Linux mremap without freeing the old mapping?

Asked 19/9, 2013 at 20:42 Answered 22/4, 2020 at 23:4

I need a way to copy pages from one virtual address range to another without actually copying the data. The ranges are massive and latency is important. mremap can do this, but the problem is it also deletes the old mapping. Since I need to do this in a multithreaded environment I need the old mapping to be simultaneously usable, I will free it later when I'm certain no other threads can be using it. Is this possible, however hacky, without modifying the kernel? The solution only need work with recent Linux kernels.

Cinthiacintron answered 19/9, 2013 at 20:42 Comment(6)

Out of curiosity, why bother with remap if the memory is still being accessed at the old address? – Jiujitsu 19/9, 2013 at 20:44

Is there another mechanism to map the same pages to a new, larger mapping at a different address? That would answer the question. – Cinthiacintron 19/9, 2013 at 20:49

I don't know the answer to your question (AFAIK it's impossible), but I'm curious as to why you need that. After all, if you only need to enlarge the mapping, that should be possible without relocating it, as long as you keep adjacent mapping well-spaced, which should not be a problem unless you're running a 32-bit kernel. – Jiujitsu 19/9, 2013 at 20:52

Difficult and unreliable with potentially hundreds of thousands of large mappings on x64. I'd rather modify the kernel. These mappings are actually mapped shm_open names. I think it might be possible to extend the mapping with ftruncate and then map the new larger region in an overlapping new mmap in the same process. Is that possible? – Cinthiacintron 19/9, 2013 at 21:3

Are you mapping an actual file, or an anonymous region? I think if it's a file, then you can use mmap the same file again and get a different set of addresses. – Joellyn 19/9, 2013 at 21:56

Btw, the kernel has added support for this since 5.7, see MREMAP_DONTUNMAP – Cinthiacintron 2/2 at 17:56

It is possible, although there are architecture-specific cache consistency issues you may need to consider. Some architectures simply do not allow the same page to be accessed from multiple virtual addresses simultaneously without losing coherency. So, some architectures will manage this fine, others do not.

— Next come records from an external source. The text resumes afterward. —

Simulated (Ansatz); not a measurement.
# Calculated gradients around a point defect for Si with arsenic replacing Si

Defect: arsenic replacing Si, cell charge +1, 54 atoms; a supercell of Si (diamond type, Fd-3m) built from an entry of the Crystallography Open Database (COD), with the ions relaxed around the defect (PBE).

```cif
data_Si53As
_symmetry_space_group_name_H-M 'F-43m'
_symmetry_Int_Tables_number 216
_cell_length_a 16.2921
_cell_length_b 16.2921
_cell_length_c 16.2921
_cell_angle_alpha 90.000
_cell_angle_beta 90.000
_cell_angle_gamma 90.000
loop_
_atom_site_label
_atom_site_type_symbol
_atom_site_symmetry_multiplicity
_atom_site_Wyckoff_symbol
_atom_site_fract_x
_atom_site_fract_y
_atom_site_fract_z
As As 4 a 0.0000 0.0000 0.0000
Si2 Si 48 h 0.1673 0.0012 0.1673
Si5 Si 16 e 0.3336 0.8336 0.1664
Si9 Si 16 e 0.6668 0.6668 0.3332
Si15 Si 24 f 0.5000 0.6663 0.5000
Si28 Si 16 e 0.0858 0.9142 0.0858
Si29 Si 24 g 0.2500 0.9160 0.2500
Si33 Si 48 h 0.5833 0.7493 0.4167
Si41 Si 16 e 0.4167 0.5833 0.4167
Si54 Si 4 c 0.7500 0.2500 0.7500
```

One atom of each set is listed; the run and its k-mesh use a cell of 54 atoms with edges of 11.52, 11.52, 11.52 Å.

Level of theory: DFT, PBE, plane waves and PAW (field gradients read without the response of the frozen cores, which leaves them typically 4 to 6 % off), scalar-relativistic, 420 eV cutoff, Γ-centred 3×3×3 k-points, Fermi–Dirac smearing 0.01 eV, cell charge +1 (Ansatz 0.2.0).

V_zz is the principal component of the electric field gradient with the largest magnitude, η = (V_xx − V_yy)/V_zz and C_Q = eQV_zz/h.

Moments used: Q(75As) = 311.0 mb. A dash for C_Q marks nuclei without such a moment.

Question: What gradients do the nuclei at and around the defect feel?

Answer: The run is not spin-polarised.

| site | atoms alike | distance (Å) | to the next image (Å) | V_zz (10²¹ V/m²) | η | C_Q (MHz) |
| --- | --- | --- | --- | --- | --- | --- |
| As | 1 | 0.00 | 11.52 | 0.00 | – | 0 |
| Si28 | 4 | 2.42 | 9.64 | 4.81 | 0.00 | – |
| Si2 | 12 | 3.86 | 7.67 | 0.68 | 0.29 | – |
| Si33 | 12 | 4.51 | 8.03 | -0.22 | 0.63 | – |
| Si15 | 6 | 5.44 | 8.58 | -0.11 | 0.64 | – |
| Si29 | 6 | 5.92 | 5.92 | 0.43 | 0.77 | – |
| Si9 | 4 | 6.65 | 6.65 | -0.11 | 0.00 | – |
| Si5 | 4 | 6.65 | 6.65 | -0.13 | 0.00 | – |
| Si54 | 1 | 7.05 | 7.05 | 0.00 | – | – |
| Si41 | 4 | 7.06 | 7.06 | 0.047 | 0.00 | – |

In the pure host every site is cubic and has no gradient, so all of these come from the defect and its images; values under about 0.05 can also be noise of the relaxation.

Edited to add: AMD64 Architecture Programmer's Manual vol. 2, System Programming, section 7.8.7 Changing Memory Type, states:

A physical page should not have differing cacheability types assigned to it through different virtual mappings; they should be either all of a cacheable type (WB, WT, WP) or all of a non-cacheable type (UC, WC, CD). Otherwise, this may result in a loss of cache coherency, leading to stale data and unpredictable behavior.

Thus, on AMD64, it should be safe to mmap() the same file or shared memory region again, as long as the same prot and flags are used; it should cause the kernel to use the same cacheable type to each of the mappings.

The first step is to always use a file backing for the memory maps. Use mmap(NULL, length, PROT_READ | PROT_WRITE, MAP_SHARED | MAP_NORESERVE, fd, 0) so that the mappings do not reserve swap. (If you forget this, you'll run into swap limits much sooner than you hit actual real life limits for many workloads.) The extra overhead caused by having a file backing is absolutely neglible.

Edited to add: User strcmp pointed out that current kernels do not apply address space randomization to the addresses. Fortunately, this is easy to fix, by simply supplying randomly generated addresses to mmap() instead of NULL. On x86-64, the user address space is 47-bit, and the address should be page aligned; you could use e.g. Xorshift* to generate the addresses, then mask out the unwanted bits: & 0x00007FFFFE00000 would give 2097152-byte-aligned 47-bit addresses, for example.

Because the backing is to a file, you can create a second mapping to the same file, after enlarging the backing file using ftruncate(). Only after a suitable grace period -- when you know no thread is using the mapping anymore (perhaps use an atomic counter to keep track of that?) --, you unmap the original mapping.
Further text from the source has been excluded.